Mar 222010

Whenever a fault occurs on a resource, this may impact multiple resources (physical or logical) in the infrastructure. This impact may also lead to alarm generation from those items.

In order for the operational staff to react to incidents in a more effective way, the root cause of these alarms should be identified. After identifying the root alarm, all the child alarms could be linked to that alarm and “hide” from the operator console.

In fault management, the root cause analysis is done via applying correlation algorithms among a set of alarms. Fault managers use expert systems to run these correlations.

There are 2 types of correlation that is implemented by fault management systems.

• Rule based correlation
• Topology based correlation

Rule based correlation is the simplest type of correlation. The main idea is to collect the alarms that are arrived within a predefined time period (window) and apply some rules (if statements) on those alarms to find the root cause (sometimes call the mother alarm) of those alarms.

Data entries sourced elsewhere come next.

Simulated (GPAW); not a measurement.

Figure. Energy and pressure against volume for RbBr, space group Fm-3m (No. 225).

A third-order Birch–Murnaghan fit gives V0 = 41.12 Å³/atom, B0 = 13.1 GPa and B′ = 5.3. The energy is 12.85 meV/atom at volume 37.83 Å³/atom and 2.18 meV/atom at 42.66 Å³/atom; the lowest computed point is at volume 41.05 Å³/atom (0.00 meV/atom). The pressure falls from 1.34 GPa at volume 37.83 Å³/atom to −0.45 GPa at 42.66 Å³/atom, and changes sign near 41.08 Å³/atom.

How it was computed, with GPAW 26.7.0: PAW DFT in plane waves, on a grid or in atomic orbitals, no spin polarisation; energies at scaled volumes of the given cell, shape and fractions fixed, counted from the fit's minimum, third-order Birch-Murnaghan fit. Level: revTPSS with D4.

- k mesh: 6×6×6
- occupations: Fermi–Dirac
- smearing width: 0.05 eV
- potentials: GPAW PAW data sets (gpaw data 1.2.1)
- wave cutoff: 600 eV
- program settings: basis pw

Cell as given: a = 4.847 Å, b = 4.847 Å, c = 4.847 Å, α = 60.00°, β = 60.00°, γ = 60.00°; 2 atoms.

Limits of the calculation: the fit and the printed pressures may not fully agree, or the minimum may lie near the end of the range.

Topology based correlation is harder to impalement. In this type of correlation, the resource models should be imported to the expert systems. These are hierarchical service models that describe the mother-child relationships between the resources. A simple example would be port->interface->sub interface. Generally these experts do not have rich user interfaces. This is because they deal with thousands of alarms and complex resource models.

The resource models are similar to SQM models. So, some customers decide to do the service impact analysis on their fault managers. This is a completely legal approach and sometimes the right one especially if you don’t have a scalable SQM tool. However, if there is an SQM tool on the environment, service impact analysis responsibility should be given to that tool.